The new album's 11 tracks bring together ideas that Grian Chatten (vocals), Carlos O'Connell (guitar), Conor Curley (guitar), Conor Deegan (bass) and Tom Coll (drums) have been developing since the release of 'Skinty Fia' in 2022, while touring the US and Mexico with the Arctic Monkeys. The five band members shared their music and found a connection with artists who skillfully build their own expansive creative worlds: the attitude and aesthetic sheen of artists like Shygirl and Sega Bodega, the bold sonic palettes of hip-hop and heavy metal, Mos Def, A$AP Ferg, OutKast and Korn. They had time on their hands to develop their own visions for the music of the future: O'Connell moved to Spain's Castilla-La Mancha region and later became a father, while Chatten spent time in LA and Deegan in Paris.

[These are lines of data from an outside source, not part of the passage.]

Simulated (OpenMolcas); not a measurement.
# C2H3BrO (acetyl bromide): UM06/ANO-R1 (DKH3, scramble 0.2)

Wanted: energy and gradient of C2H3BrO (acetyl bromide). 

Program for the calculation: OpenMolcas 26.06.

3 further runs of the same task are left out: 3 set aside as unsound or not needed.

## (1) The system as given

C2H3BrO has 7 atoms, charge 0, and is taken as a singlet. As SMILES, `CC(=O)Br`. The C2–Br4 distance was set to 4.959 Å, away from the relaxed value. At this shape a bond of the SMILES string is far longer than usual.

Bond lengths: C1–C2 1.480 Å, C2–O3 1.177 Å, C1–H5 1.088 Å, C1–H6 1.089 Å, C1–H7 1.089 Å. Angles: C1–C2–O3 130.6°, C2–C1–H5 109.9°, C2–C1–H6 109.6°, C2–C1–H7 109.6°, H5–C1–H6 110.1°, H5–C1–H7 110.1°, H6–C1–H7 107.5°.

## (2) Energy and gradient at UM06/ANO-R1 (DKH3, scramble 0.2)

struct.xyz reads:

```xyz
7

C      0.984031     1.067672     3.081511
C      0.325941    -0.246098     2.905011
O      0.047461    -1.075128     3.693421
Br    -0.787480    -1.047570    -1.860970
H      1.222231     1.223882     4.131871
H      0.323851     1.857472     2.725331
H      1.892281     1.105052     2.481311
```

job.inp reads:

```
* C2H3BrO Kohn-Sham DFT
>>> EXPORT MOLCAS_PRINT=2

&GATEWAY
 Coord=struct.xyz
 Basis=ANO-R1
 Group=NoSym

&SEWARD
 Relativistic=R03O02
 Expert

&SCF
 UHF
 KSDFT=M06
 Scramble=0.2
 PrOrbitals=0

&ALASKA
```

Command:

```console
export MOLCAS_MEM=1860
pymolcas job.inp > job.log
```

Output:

They put down deeper roots in London. Each member spent time exploring their personal boundaries - experimental riffs, chord progressions and far-fetched lyrical allusions with no intention of ultimately making a record. After completing the US arena tour in the fall of 2023, they spent a month writing together again, three weeks of pre-production in a studio in north London and a month in a chateau near Paris, where they slept amongst the studio equipment and completely immersed themselves in their music.
Of the album's title, Conor Deegan says: "We've always had this sense of idealism and romanticism. Each album moves further away from looking at these things through the lens of Ireland, as directly as the (Mercury Prize-nominated) debut Dogrel. The second album (the GRAMMY-nominated A Hero's Death) is about that distancing, and the third (Skinty Fia) is about Irishness displaced in the diaspora. Now let's look at where and what else there is to be romantic about." Explaining the theme, Chatten is reminded of the anime 'Akira' by Katsuhiro Ôtomo, in which love develops around the characters despite a maelstrom of technological decay and political corruption. "That fascinates me - falling in love at the end of the world," he says. "The album is about protecting that little flame. The bigger Armageddon gets, the more precious it becomes," and O'Connell adds, "This record is about deciding what is fantasy - the tangible world or the world you move in your mind. What represents reality more? It feels almost spiritual to us."
The sonic evolution of the band, who cut their teeth with antagonistic punk sensibilities on their early albums, is an ascent to grungier breaks, dystopian electronica, hip-hop percussion and dreamy slowdive-esque textures that may surprise fans. The shoegaze touches first heard on 'Skinty Fia' continue to unfold on 'Romance'. But any "retro aesthetic", as Chatten describes it, is left behind. Looking ahead to the upcoming release, Chatten says: "We're saying things on this record that we've wanted to say for a long time. I never feel like it's over, but it's nice to feel lighter." For better or worse, the fantasy is palpable, and Fontaine's D.C. embrace both ends of oblivion.
"Romance", the band's first album on XL Recordings, will be brought to life on a world tour starting this summer with stops at the Southside & Hurricane, Glastonbury and Reading & Leeds festivals and across Europe. Headline dates in the UK and USA will be announced shortly.